I'm not afraid of heights, I'm afraid of falling from them.
It's also a metaphor, albeit an ill-constructed metaphor, which I must confess also seems rather cliche.
But I feel it needs to be said because if you haven't already reached this point, you will and when you do, you need to know you're not absolutely crazy.
Then again, I'm sharing my experience and it's likely I'm a little unhinged so... perhaps you are crazy.
It's okay. We're all a little mad here.
Last Friday it was revealed that I was one of the very lucky ten people to be added as an expansion pack to Geek & Sundry's vloggers. And of course I'm elated, exhilarated--over the moon...
But I'm also absolutely terrified.
There's a weird comfort in failing, I think. Or, rather a part of you does get comfortable with it. You try your hardest and you slide back down.
There's not really a risk if you've already mentally prepared yourself for it.
But succeeding is a different beast. And it's one I've honestly struggled with as an artist. I can't tell you how long it took me to manage a simple "thank you" when someone complimented my work. I had trouble making excuses. I still have trouble making excuses. Criticism was easier to hear. I knew how to filter it, how to use it to improve things.
We create because we enjoy it--and of course we want an audience and we want an audience to like it but once you know people are honestly paying attention, there is a definite feeling of stage fright in that.
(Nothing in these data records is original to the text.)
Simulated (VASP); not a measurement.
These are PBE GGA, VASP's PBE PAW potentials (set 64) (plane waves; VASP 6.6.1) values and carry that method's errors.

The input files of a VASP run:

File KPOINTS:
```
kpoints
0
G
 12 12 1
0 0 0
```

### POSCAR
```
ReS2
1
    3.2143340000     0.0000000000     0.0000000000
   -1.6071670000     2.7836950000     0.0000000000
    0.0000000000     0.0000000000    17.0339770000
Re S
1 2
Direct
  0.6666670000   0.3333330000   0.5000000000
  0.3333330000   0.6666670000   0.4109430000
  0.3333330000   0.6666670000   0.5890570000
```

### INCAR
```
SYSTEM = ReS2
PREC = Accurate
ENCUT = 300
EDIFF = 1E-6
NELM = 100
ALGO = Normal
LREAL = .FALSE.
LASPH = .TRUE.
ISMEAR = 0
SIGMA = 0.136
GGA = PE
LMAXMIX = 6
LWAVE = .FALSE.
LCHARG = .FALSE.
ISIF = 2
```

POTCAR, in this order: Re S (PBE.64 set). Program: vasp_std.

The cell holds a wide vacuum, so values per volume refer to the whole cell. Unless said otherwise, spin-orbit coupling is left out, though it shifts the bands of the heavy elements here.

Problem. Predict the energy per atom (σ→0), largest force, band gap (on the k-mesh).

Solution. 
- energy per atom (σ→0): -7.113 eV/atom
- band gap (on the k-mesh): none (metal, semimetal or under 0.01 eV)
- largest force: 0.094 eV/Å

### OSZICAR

Because once you succeed at something--even if it's a small something, the risk of failure seems ten times more petrifying. If you fall on your face, there are more people to witness, if you make a false move, you could damage everything.
Failure means there's work to do. Success means "you got it, now don't fuck it up."
Even though it isn't true, succeeding once seems to take away the freedom to fail any time after it.
It's a scary thought, really. Maddeningly scary.
Or maybe just being scared of doing well seems crazy. I'm not entirely sure. I felt pretty crazy this weekend. Sliding back and forth from dancing for joy and vomit inducing panic.
Admittedly, looking back, I realize that panic was fueled by the emotional stress of needing to finish two major projects before the end of the month while moving and agitated by the physical stress that was the insanity of the Spartan race.
So maybe that's not an entirely accurate observation in this case.
But the point is there is some terror in succeeding in what you're doing. There's a huge difference in the mindset of wanting something and actually achieving it and that's okay. It really is. There's nothing wrong with being scared about it because it means you care--you want it to be good.
And if you care about something badly enough, you probably should be a little scared. Scared you'll mess it up, scared you'll lose it... But that shouldn't stop you from going for it with all of you.
If you haven't got to it yet, deep breath, you will. And when you do remember that being scared of it is completely fine. You're not crazy.
You just care.
I think we need more of that in the world sometimes.